Cloud: A term commonly used to refer to a remote server you can reach via the Internet and on which you can store data and then later access using a user ID and password.
Predictive Analysis: Using data to make assumptions about your crops, livestock and other aspects of the farm.
Processor: A device such as a calculator or computer that performs operations on data.
Scalability: The ability of a computer application to continue to function well when it is handling data that has been increased in size or volume.
Small Data: A set of numbers or figures from a single farm, often referred to as foundational data, that is not combined with any other farmer’s data.
Telematics: The ability of computers/machines to transmit data among themselves. In farming, this is the foundation for practices such as fleet management and wireless data transfer.
"It’s not dynamic enough to look at all that stuff yet, but it will get there," he says, adding that he expects to gain incremental benefits from using big data on his farm.
"Fine-tuning my planter so I get 5% more of my seeds placed accurately or shaving my fuel use by 1% can add up to some pretty big bucks," he notes.

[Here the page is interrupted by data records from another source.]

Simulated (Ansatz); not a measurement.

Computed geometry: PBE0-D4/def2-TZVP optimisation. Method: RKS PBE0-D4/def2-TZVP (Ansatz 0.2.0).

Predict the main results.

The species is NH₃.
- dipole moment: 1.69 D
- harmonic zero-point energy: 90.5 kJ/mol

Those farmers who have more soil and nutrient variability within a field are likely to see a more significant contribution from prescriptive services than those farmers who have soil types that vary little.
Even so, some individuals and organizations question whether big data is big enough to deliver on its promises to farmers. Sara Olson from Lux
Research Inc., says she doubts it. In fact, she is concerned the cost for the various big data services, which run between $10 and $15 per acre on average, in addition to any dollars shelled out to update or buy equipment to transmit the data, is cost prohibitive for some farmers.
Smaller acreage operators in particular are less likely to benefit, she contends, given corn prices in the $4 range.
The lack of a consistent payoff is one reason some farmers and seed companies cite for not climbing on board with big data.
"We’re evaluating a lot of options but haven’t jumped in with both feet like many of our competitors because it’s hard to consistently find the value," says Jeff Hartz, director of marketing for Wyffels Hybrids.
"We all know there’s potential to improve productivity, and it will be realized," he adds. "But maybe the right thing to do isn’t to push everyone toward increased investments in technology that’s either unproven or in its infancy. We want to do what’s consistently smart for each farmer and not simply what’s popular at the moment."
Evaluate the risks and rewards. There is a question of whether technology companies benefit from the yield data they have gathered and analyzed in ways farmers don’t know about and don’t benefit from. Some farmers wonder whether companies gathering the data will use it to identify products and services that are most profitable to individual farmers and, as a result, charge more for them.
Pitstick doesn’t think so, but he urges caution. "Beware of the profit of the prophet," he says.
There’s also the issue of who owns the data the farmer generates. While farmers almost always say they own the data, company policies don’t always indicate that, notes Steve Cubbage, owner and president of Prime Meridian LLC, based in Nevada, Mo. The company provides farmers and retailers with precision data services and analytics.
"Some of these companies pat you on the back and say they’ll take care of you, but if you dig into the fine print, you might not walk away with warm fuzzies," he says.
Sometimes there’s a lot of fine print to wade through. The contracts corporations are asking farmers to sign range in length, from as little as two pages to 10 pages.
Language varies from simple, easy-to-understand content to complex, legal jargon (see "Before You Sign on the Dotted Line" below).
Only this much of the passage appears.